This report assesses the prospects for residential solar, batteries and electric vehicles (EVs) in Britain and Germany. These technologies are expected to be at the centre of global energy system disruption in the future, because of declining costs and their close fit with a global energy system increasingly transitioning towards decarbonisation, decentralisation, digitalisation and democratisation. Strong mutual benefits make these technologies even more disruptive together than in isolation. The potential contribution of battery storage towards the electrification of mobility and heating further increases its relevance and impact.
Our focus is on Britain and Germany, as two of the top four solar and EV markets in Europe. As time goes on, it is expected to see even bigger opportunities in southern European and emerging economies. Like many European countries, both Britain and Germany are now reducing support for solar power, potentially slowing the transition to renewables. Britain ended all residential solar subsidies as of March 31, 2019 and support is steadily falling in Germany, and could be phased out under present guidelines, in the second half of 2020.
This report looks at opportunities for near-term growth in the residential solar, battery storage and EV markets. The authors show that batteries and EVs can boost the economics of rooftop solar, by enabling households to use more of the solar power they produce, thereby increasing savings on their electricity bills. These savings rise over time, as the cost of rooftop solar, batteries and EVs falls. In addition, we review how regulators can reform grid services markets, to put these technologies on a level playing field with conventional generation, which further boosts income. While not a focus of this report, we note that smarter domestic tariffs that reward consumers for using off-peak power can further drive demand, as will smarter EV chargers that contribute towards grid stability.
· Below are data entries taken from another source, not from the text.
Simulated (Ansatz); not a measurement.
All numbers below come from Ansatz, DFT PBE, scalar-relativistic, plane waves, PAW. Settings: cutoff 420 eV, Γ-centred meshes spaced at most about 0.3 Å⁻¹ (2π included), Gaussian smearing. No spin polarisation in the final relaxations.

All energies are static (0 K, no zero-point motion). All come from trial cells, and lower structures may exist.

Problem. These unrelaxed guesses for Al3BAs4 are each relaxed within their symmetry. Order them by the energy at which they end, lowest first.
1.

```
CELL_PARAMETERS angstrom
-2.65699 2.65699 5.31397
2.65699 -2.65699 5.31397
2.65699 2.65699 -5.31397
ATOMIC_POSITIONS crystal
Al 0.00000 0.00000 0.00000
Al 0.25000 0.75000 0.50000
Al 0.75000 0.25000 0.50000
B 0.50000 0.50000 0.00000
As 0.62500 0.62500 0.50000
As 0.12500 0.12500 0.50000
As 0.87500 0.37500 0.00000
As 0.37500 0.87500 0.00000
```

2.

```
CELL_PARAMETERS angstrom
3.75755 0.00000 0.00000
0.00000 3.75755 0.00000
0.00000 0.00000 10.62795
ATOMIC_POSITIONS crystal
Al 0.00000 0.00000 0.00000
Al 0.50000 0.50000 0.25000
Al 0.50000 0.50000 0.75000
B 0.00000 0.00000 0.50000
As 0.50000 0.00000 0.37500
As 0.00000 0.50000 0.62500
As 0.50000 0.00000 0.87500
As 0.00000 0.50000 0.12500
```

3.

The authors' analytical approach was to estimate how many years of electricity bill, road fuel and other savings it would take for households to recoup their initial investment on various combinations of solar, batteries and EVs. Such payback periods are a useful measure familiar to households making these investment decisions. The models were developed using actual cost data as provided by a range of solar, battery and EV providers in Britain and Germany. Various cost reduction assumptions were made to calculate the payback periods for new projects through 2030.
- Solar feed-in tariffs and higher retail power prices in Germany result in far shorter payback periods for residential solar systems.
- Smart devices almost halve solar payback periods in Britain.
- Adding an EV and/or battery system reduces solar payback periods in Britain.
- Solar-battery-EV systems presently compete on an unlevel playing field in grid services markets.
- Combined solar-battery-EV systems could quickly become an obvious choice for households with available roof-space and EV home-charging if the cost reduction assumptions bear out.